Henry asked me to go check out his project up at the Dregs, he said he'd bolted a pretty and hard arete. Given the fact that almost every 'arete' in Bozeman is more of a rounded prow I was pretty skeptical. It turns out that I was wrong to doubt Henry's assessment, he bolted what must be one of the sharpest overhanging aretes I've ever seen.
The Incisor as seen from the trail. It's the downhill side of that big hanging block behind the tree.
This is the stellar view from the main wall of climbs at the Dregs, unlike other areas in Gallatin Canyon there's almost no river or car noise up here.
Henry just after whipping from his day one high point.
The Incisor Arete is brutally hard, with a crux only 20ft tall it's amazing how full body tired you get trying it. Your hands are tired of pinching and crimping, your forearms and biceps are burning from long moves and slaps on small holds, your legs are shaking from trying to wrap the arete with your left thigh while standing on it with your right foot, and your mind is whimpering that the whole thing is going to fall over like a giant cleaver.
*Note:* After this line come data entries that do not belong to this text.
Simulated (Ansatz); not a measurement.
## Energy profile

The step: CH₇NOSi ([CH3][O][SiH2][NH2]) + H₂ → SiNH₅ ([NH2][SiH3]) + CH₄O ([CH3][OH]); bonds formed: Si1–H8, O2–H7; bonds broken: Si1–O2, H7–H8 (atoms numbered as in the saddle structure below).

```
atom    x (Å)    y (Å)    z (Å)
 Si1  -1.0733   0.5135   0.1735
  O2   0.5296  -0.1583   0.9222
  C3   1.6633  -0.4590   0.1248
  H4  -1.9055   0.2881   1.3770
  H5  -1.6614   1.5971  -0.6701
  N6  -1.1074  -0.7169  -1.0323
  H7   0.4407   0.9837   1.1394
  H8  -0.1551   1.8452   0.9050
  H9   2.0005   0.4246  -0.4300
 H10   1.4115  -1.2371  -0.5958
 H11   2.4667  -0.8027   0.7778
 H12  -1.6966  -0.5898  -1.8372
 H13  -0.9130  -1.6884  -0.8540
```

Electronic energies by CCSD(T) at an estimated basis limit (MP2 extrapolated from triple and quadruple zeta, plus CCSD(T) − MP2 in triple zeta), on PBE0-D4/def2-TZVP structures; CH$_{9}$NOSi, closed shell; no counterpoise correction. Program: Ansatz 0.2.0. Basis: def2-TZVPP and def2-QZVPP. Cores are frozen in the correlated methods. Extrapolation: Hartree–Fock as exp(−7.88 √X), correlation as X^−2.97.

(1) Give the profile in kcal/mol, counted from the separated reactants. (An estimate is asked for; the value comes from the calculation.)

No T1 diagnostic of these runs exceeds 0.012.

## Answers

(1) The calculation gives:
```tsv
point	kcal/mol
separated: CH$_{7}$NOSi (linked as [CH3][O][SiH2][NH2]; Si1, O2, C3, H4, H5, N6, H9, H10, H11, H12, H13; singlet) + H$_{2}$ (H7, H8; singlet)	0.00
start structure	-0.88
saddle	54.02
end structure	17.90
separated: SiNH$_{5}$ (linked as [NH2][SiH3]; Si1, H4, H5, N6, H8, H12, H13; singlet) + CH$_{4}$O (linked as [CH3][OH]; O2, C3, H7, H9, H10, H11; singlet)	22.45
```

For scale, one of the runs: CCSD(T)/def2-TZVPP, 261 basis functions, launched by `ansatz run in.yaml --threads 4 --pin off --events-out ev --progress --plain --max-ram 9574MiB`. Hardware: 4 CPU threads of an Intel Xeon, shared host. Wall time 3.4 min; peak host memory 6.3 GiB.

Yesterday when Henry suggested we go back up to the Incisor I was pretty sure we'd end up freezing our butts off at the cave instead. Fortunately more psyched heads prevailed and we ended up hiking up and having a great session.
The stick was a life saver on the S2 approach, although crampons would have been better.
Henry forgot his harness so he climbed all day in this full body maternity harness.